I recently wrote a Guest Blog Entry for the Weakonomics blog entitled Rational Investing in Irrational Markets.
Juicy Excerpt: But wait. The market is rational. A rational market would price stocks properly. There cannot be overvaluation in a market that is rational. Belief in the one idea logically rules out belief in the other.
John Walter Russell says
Here is a reference for Benjamin Graham’s 25% to 75% allocation rules: The Intelligent Investor, fourth revised version, pages 4 and 5 and also page 74.
Have fun.
John Walter Russell
Rob says
Thanks.
Rob
Will Redman says
[also provided to the orignial blog]
The book simply does not support that as being Graham’s FOREMOST advice.
A direct scan of the applicable page, with link below, will serve our purposes nicely top prove my point. Note that he says making an stock/bond apportionment (say 50/50) and then rebalancing back to the desired allocation as the market moves, is the favored approach (he gives a 5% band as the threshold in this example).

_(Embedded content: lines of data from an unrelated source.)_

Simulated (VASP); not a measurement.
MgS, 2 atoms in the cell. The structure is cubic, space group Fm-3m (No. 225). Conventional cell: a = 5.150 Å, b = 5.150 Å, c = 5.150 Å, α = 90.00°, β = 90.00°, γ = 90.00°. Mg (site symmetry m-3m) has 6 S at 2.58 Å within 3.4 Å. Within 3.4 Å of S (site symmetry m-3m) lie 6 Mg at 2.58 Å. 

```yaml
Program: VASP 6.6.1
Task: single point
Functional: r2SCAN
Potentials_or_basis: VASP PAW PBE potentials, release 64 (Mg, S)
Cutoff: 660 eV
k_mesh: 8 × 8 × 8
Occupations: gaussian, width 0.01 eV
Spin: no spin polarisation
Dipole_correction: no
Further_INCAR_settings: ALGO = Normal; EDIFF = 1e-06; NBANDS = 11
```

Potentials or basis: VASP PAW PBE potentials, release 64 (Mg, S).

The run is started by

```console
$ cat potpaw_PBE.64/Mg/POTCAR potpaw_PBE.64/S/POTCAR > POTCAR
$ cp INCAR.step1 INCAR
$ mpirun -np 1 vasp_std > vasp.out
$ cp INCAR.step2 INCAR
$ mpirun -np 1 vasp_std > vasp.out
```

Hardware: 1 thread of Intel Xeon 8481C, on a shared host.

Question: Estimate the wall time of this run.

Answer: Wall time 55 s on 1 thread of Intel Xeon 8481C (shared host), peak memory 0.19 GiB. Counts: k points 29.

He THEN gives the idea of trying to move based on market valuations AS AN ALTERNATIVE to the fixed allocation described above, with rebalancing.
Sorry, if that is the best support Mr. Bennett can garner for his vague system, then he has merely reinforced that Mr. Value Investor himself, Benjamin Graham, recommended the equivalent of a buy-n-hold approach, with periodic rebalancing, as is favored by Mr. Bogle, and many others.
See for yourself:
http://i30.tinypic.com/3009rip.jpg
A nearby footnote also re-enforces Mr. Graham’s early pre-eminence in recognizing behavioral issues associated with trying to pick times and values to move into and out of the market:
http://i31.tinypic.com/foqik2.jpg
Rob says
Thanks for providing the link to the page of the book, Will. That’s extremely helpful.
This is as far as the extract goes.